Thursday, July 21, 2005
I'm an artist, so I can say 'let me paint you a picture' and it won't be completely pretentious. Or does being an artist in the first place automatically necessitate pretention? Buggered if I know, I'm probably too close to the problem to see it clearly.
Anyways. Let me paint you a picture.
You're at US Cellular, on what basically amounts to the wrong side of Chicago, for a White Sox/Tigers game, and it starts to pour. Your team is down 2-1, but you're the goddamn White Sox, it's early in the game, that's nothing to you this year. The grounds crew rolls out the tarp and the rain delay drags on-- 20 minutes, 30 minutes, an hour. Fans are leaving in droves, and if the park was never too full to begin with, now the crowd looks positively skeletal.

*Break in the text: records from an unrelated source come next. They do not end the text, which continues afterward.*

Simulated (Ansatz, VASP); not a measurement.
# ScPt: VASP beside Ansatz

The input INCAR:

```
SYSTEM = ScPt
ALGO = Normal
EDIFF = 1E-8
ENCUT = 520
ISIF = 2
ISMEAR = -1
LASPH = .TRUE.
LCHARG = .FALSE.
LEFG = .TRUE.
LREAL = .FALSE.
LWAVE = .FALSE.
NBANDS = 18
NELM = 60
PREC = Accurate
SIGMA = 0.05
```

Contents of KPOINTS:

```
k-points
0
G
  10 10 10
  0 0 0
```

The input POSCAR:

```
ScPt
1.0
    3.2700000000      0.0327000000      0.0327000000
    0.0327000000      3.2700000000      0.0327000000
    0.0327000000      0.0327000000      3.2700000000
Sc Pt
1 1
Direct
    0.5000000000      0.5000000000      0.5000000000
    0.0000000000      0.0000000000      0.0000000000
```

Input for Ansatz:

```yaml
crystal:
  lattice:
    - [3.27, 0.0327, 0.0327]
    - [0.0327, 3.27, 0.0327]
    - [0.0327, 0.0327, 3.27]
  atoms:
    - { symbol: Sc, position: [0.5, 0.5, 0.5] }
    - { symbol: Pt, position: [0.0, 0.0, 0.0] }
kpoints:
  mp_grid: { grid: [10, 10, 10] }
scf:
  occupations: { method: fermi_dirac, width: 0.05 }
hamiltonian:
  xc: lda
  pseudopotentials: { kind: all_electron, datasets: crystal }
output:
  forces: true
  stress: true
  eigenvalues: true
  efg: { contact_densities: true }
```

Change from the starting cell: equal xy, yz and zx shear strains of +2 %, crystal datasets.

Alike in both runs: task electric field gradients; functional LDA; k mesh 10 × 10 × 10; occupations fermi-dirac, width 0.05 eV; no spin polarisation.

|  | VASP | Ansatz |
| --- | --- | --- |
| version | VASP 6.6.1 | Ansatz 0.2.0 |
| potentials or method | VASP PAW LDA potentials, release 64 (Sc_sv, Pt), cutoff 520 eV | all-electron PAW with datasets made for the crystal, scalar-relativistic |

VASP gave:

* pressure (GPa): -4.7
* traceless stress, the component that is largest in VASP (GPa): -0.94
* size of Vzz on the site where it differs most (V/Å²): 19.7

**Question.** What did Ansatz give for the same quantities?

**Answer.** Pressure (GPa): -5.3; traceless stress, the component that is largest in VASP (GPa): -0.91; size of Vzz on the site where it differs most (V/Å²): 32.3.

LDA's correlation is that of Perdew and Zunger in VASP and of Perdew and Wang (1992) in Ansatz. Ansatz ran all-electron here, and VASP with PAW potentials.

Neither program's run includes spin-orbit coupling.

But goddammit, you're a White Sox fan, and you're here to watch a ballgame, and you'll be damned if you leave the park when there's still a sliver of a chance that the game will be played. You're soaked and you're bored and you're probably sitting all alone in your section because everyone else has fled.
Suddenly you see two guys emerge from the home dugout. Since you're still at the park, it's safe to assume you're a pretty hardcore fan, so you immediately recognize the two as Mark Buehrle and Willie Harris. It's still a rain delay, the field is still covered by a tarp, you wonder what the hell they're doing coming out into the open and getting wet.
They get a running start and hurl themselves at the tarp, sliding across it on their stomachs like absurd, cleated penguins, huge jets of water sluicing off in a V-shaped wake after them, laughing hysterically. They get up and do it again, and you're reminded of little kids playing on the Slip'n'Slide on a hot and sunny day, only the Slip'n'Slide is the tarp covering the infield, and the little kids are your light-hitting backup second baseman and your fast-working All Star starting pitcher.
The White Sox go on to lose 8-6, because they ran into the wrong side of the unstoppable Chris Shelton and the resurgent Omar Infante, dropping the series to the Tigers. You sat through an hour and 11 minutes of rain delay just to watch your team lose at home to a squad that can't even hang tough at .500, but as you leave the park you've got a bit of a smile on your face, because you're a real fan who stuck around to watch your boys and you got to see them goofing around on the tarp, having a stupid good time themselves but also putting on a show for the people who, in the end, probably deserved it most.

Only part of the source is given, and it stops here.